What you should know

After a couple separates, one spouse may be obligated to pay the other spousal support to help with living expenses. If they have children, one parent may be obligated to pay the other child support to help cover the costs of raising them. (Or, both parents may be obligated to pay the other in a shared parenting arrangement).

Different tax rules apply to each of these types of support payments.

Spousal support is considered taxable income for the spouse who receives it. It counts as a tax deduction for the spouse paying it.

Child support, however, is generally not taxable or deductible.

We explain these general rules and what these terms mean below.

Spousal support payments are like any other kind of income. The spouse who receives them (the recipient) must report the support payments as taxable income to the Canada Revenue Agency. And they must pay income tax on the payments.

The spouse who pays the support (the payor) can claim it as a deduction. (It’s like deducting contributions to registered retirement plans or child care expenses). These deductions reduce the amount of income tax the payor has to pay.

For spousal support payments to be taxable and deductible, all child support payments must be fully paid in the current and previous years. Also, the spousal support payments must be:

  1. Paid because of a written agreement or a court order. The written agreement or court order must clearly state the amount to be paid to the recipient as spousal support.
  2. Paid on a periodic basis, such as once a month or once every two weeks. (Spousal support paid in a one-off lump sum is generally not taxable or deductible.)
  3. Actually paid by the payor.

Spousal support that’s paid indirectly, such as by paying the mortgage, may not be taxable or deductible. If you are considering such an arrangement, you should get legal advice.


Spousal support decisions have serious tax consequences for both spouses. You should get advice from a family lawyer or tax advisor before signing a support agreement.

There must be a written agreement or a court order

For spousal support payments to be taxable and deductible, there has to be a written support agreement or court order. A couple can agree between themselves that spousal support will be paid. But the payor won’t be able to claim a deduction on their taxable income unless they have a written agreement or court order confirming the periodic spousal support.

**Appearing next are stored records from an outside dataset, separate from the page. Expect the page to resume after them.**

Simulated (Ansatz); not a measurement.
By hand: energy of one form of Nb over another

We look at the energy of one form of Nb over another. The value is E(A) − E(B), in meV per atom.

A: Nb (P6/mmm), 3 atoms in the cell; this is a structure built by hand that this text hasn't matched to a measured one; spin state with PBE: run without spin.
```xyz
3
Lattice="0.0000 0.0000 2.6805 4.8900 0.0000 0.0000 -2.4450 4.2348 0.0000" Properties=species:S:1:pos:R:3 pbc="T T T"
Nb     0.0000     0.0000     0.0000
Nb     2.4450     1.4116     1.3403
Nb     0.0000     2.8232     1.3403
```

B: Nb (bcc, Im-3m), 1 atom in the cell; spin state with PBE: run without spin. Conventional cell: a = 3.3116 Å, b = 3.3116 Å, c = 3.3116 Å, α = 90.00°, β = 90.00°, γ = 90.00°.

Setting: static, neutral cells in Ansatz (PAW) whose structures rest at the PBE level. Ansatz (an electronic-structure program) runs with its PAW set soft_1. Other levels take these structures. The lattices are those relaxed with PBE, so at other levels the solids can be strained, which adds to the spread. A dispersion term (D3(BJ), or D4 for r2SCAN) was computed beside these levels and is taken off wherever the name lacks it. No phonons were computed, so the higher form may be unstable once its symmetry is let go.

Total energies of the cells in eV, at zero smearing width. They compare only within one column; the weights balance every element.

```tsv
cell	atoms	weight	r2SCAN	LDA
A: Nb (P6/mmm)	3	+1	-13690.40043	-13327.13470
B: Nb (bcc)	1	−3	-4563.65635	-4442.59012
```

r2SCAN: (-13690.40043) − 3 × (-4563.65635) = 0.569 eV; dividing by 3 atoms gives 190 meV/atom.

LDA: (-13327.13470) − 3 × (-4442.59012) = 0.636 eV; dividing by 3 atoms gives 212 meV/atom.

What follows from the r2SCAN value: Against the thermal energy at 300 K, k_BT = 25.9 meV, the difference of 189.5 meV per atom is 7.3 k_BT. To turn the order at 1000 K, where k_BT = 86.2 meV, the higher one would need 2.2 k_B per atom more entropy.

If the parties have a written separation agreement, it must state the separation date. It should also set out the terms of the spousal support payments to be made, including:

  • the date the support payments begin,
  • when the payments are due, and,
  • the amount payable.

A spousal support order or written agreement must be registered with the Canada Revenue Agency. (You don’t need to register an order or agreement if it’s for child support only.) To register your spousal support order or agreement, you need to fill out the registration of family support payments form. Then submit it to the Canada Revenue Agency.


Spousal support payments are tax deductible and child support payments aren’t. Because of this, an agreement or order must be clear about what kind of support is being paid and how much. If the agreement says one sum is to be paid for both spousal support and child support, the Canada Revenue Agency will treat the whole amount as child support. In that circumstance, the spouse paying support will not get a tax deduction.

The spousal support must be paid by a spouse to their spouse

Generally speaking, spousal support payments are only taxable and deductible if they’re made by a spouse to a spouse or former spouse.

The payor shouldn’t have someone else make the support payments on their behalf, or pay them out of a joint account.

Support payments aren’t usually deductible if they’re paid to someone else. A spouse might, for example, pay a smaller amount of spousal support. But, they may make up the difference by covering the mortgage on the family home. Before agreeing to this kind of payment arrangement, it’s important to get the advice of a lawyer or accountant. You want to be sure that Canada Revenue Agency will treat the support payments in the way that works best for your financial situation.

Proving that the spousal support payments were actually paid

For spousal support payments to be taxable and deductible, the payments must be actually paid.

Problems can come up when support is paid in cash. One spouse might say they made a payment while the other spouse denies receiving it.

It’s a good idea to make support payments by cheque, electronic money transfer, bank draft, or money order. These are ways that prove you paid. If a payment is made in cash, it’s important to get a signed receipt from the spouse. It should clearly state the amount, the date, and the purpose of the payment.


Keep a record of every spousal support payment. Keep copies of cancelled cheques or receipts of electronic money transfers. Make a note on each cheque or receipt what time period the payment covered.

For child support orders or agreements made after 1997, there are no tax implications for child support payments. That is, the recipient can’t claim them and the payor can’t deduct them.

Parents with a child support order or agreement made before 1997  

Up until 1997, child-support payments were taxable and deductible. So if child support is being paid under a written agreement or court order made before 1997, those older rules apply. That is, in those cases, child support is taxable income for the recipient and is deductible from the payor’s taxable income.


Parents with an agreement or order made before 1997 can, legally, “grandfather in” the old rules which allowed tax credits and deductions for child support payments. But the couple can also agree not to. That is, they can agree that they will follow the current tax rules (so child support would not be taxable and deductible). If they do decide to go that route, they must file a form with the Canada Revenue Agency. Once they do this, they can’t go back to the old rules.

For the support recipient, the cost of getting or enforcing support is deductible from their income. That is, legal fees for these actions can be deducted. (Though only the fees relating to the support amount.)

The cost of defending a claim for support or payment of support is not deductible.


Ask your lawyer for a letter estimating how much of their time on your file went towards the spousal support or child support claim. That will help you know how much you can deduct on your taxes.

Who can help

Canada Revenue Agency has information on their website about how taxes affect support payments.

The Canadian Bar Association has an online resource called the Tax Matters Toolkit. It explains the rules that apply when you separate or divorce, including child support rules.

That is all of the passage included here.